16.5 K-Means Clustering
First specify the desired number of clusters \(K\).
The K-means algorithm will assign each observation to exactly one of the \(K\) clusters.
16.5.1 Within-Cluster Variation
Good clustering is one for which the within-cluster variation is as small as possible The within-cluster variation for cluster \(C_k\) is a measure, \(W(C_k)\), of the amount by which the observations within a cluster differ from each other.
We want to solve
\[ \min_{C_1,\dots,C_{K}} \sum^{K}_{k=1}W(C_{k}) \] Goal is to partition the observations into \(K\) clusters, such that the total within-cluster variation, summed over all \(K\) clusters, is as small as possible.

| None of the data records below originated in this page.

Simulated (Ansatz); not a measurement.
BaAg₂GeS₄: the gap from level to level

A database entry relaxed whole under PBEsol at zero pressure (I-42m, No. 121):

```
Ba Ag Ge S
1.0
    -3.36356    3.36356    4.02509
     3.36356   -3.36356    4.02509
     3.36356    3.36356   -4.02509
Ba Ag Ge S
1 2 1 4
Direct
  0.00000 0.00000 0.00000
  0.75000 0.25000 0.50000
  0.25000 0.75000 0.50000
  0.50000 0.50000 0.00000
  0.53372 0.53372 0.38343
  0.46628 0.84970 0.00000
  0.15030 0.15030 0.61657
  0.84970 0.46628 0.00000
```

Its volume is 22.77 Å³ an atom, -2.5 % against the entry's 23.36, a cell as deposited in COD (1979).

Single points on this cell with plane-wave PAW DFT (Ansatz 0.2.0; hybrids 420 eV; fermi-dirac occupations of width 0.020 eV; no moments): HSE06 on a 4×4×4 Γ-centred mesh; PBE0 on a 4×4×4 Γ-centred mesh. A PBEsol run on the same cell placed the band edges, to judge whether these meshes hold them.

![K-means US States](imgs/kmeans3.png)
Let’s define within cluster variation using the squared Euclidian distance (the most commonly used metric)
\[ W(C_{k}) = \frac{1}{|C_k|}\sum_{i,i'\in C_k}\sum_{j=1}^{p}(x_{ij}-x_{i'j})^2 \] Note, clustering with the Euclidean Squared distance metric is faster than clustering with the regular Euclidean distance. Importantly, the output of K-Means clustering is not affected if Euclidean distance is replaced with Euclidean squared distance.
16.5.2 K-Means Algorithm
- Specify \(K\), the number of clusters
- Randomly select \(K\) initial cluster means (centroids)
- Assignment step: Assign each observation to the cluster whose centroid is closest (where closest is defined using squared Euclidean distance)
- Adjustment step:Compute the new cluster means (centroids).
- Iterate the Assignment and Update steps until the assignments no longer change.
16.5.3 K-means Example
![K-means Example](imgs/kmeans2.png)
![K-means Example](imgs/kmeans4.png)
![K-means Example](imgs/kmeans5.png)
Here, we establish a new centroid (X) based on the means of the current assignment
Then do the assignment again by cacluting the closeness to the new centroid,
![K-means Example](imgs/kmeans7.png)
![K-means Example](imgs/kmeans8.png)
![K-means Example](imgs/kmeans9.png)
![K-means Example](imgs/kmeans10.png)
16.5.3.1 Snapshot of Algorithm
Randomness of the initial choice for the starting point. We might end up with different solutions when we have different starting points.
Now, let’s take a look with various random starting points.
![K-means Snapshot](imgs/kmeans12.png)
We ended up with three clusters, but the random start value influenced, above the variance is printed, there are 4 identical solutions \(235.8\) but different order (label switching) In R we can set a seed value so that they replicate.
16.5.3.2 Local Optimum
The K-Means algorithm finds a local rather than a global optimum. This means results obtained will depend on the initial (random) cluster assignment of each observation
It is important to run the algorithm multiple times from different random starting values and then select the best solution. Here, by best, we mean the minimum within cluster variance.
16.5.4 Choosing K
![Choosing K?](imgs/kmeans13.png)
16.5.4.1 How to Choose \(K\)?
You want to maximize data reduction while making sure that you have good accuracy in terms of cluster memberships.
Some possibilities for choosing \(K\):
- Elbow method (see also within and between sum of squares in the R script)
- Information criterion approach (AIC, BIC, DIC)
- Two-step approach – using the dendogram from hierarchical clustering
- Using the Silhouette coefficient (see next)
![Elbow Method](imgs/kmeans14.png)
16.5.4.2 Silhouette Coefficient
The silhouette coefficient is one such measure. It works as follows:
For each point \(p\), first find the average distance between p and all other points in the same cluster (this is a measure of cohesion, call it \(a\)). Then find the average distance between \(p\) and all points in the nearest cluster (this is a measure of separation from the closest other cluster, call it \(b\)). The silhouette coefficient for \(p\) is defined as the difference between \(b\) and \(a\) divided by the greater of the two (\(max(a,b)\)).
We evaluate the cluster coefficient of each point and from this we can obtain the ‘overall’ average cluster coefficient.
Intuitively, we are trying to measure the space between clusters. If cluster cohesion is good (\(a\) is small) and cluster separation is good (\(b\) is large), the numerator will be large, etc.
The silhouette plot shows the that the silhouette coefficient was highest when \(k = 3\), suggesting that’s the optimal number of clusters. In this example we are lucky to be able to visualize the data and we might agree that indeed, three clusters best captures the segmentation of this data set.
If we were unable to visualize the data, perhaps because of higher dimensionality, a silhouette plot would still give us a suggestion.